While describing himself as a champion for the sanctity of life, Gov. John Kasich vetoed a bill Tuesday that would have forbidden abortions once a fetal heartbeat could be detected. The second-term Republican, however, did sign into law a second bill, a GOP-backed lame-duck measure banning abortions after 20 weeks of pregnancy — providing an exception for saving the mother’s life but none for rape or incest. The Heartbeat Bill’s foremost champion, Janet Porter of Faith2Action, immediately denounced Kasich’s “betrayal of life” and promised a campaign to find the necessary votes in the House to override the governor’s veto. The Senate’s vote was veto-proof on what would have been the nation’s most stringent abortion law. In his veto message, Kasich said the Heartbeat Bill, which would have forbid abortions at about six weeks into pregnancy, was clearly unconstitutional under U.S. Supreme Court rulings and would have resulted in an expensive — and losing — court battle. “I agree with Ohio Right to Life and other leading, pro-life advocates that Senate Bill 127 (the 20-week ban) is the best, most legally sound and sustainable approach to protecting the sanctity of human life,” Kasich said. The new law forbids termination of “a human pregnancy of a pain-capable unborn child.” Abortion-rights supporters objected to both bans, while Ohio Right to Life members, who opposed the Heartbeat ban, welcomed what they viewed as the more-reasonable and more-likely-to-be-upheld restriction.
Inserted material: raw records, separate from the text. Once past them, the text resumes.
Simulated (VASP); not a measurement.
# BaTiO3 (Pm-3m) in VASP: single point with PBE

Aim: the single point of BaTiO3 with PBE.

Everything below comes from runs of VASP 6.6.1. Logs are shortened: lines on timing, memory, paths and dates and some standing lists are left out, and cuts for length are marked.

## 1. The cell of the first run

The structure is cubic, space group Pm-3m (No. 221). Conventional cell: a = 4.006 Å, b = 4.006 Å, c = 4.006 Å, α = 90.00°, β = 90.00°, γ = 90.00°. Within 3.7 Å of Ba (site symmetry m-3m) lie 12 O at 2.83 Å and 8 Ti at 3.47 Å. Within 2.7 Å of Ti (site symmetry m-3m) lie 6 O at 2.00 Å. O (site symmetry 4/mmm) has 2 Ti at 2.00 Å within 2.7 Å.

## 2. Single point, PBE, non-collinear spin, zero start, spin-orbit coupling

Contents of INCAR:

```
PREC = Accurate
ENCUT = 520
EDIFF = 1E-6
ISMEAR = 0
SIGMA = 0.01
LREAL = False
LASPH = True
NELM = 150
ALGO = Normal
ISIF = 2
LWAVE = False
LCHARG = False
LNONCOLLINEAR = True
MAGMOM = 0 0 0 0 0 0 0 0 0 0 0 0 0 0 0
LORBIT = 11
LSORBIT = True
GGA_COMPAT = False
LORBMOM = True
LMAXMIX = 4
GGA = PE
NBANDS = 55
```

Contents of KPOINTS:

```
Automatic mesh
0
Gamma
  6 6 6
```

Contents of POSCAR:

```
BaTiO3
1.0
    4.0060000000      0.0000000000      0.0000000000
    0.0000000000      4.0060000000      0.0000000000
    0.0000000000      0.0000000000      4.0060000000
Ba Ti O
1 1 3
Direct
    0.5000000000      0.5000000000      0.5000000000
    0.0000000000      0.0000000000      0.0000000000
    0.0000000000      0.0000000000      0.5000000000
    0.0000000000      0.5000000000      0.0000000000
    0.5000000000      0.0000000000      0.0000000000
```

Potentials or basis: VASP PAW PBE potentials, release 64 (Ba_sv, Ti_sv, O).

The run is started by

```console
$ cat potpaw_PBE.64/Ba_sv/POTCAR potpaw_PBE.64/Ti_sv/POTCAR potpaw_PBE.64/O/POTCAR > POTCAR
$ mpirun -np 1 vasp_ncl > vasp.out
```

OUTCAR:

Some context, from The New York Times:
With the governor’s signature, Ohio becomes the 18th state to adopt a 20-week abortion ban, though two of the bans — in Arizona and Idaho — have been struck down as unconstitutional by federal courts. Legal experts say Ohio’s 20-week ban is far more likely to survive a constitutional challenge than the heartbeat bill.
Barring court action, the law will take effect in 90 days, but a legal challenge appears inevitable. The American Civil Liberties Union of Ohio, which said on Tuesday that the measure was “unconstitutional and will harm women and families,” was expected to file a suit to block it.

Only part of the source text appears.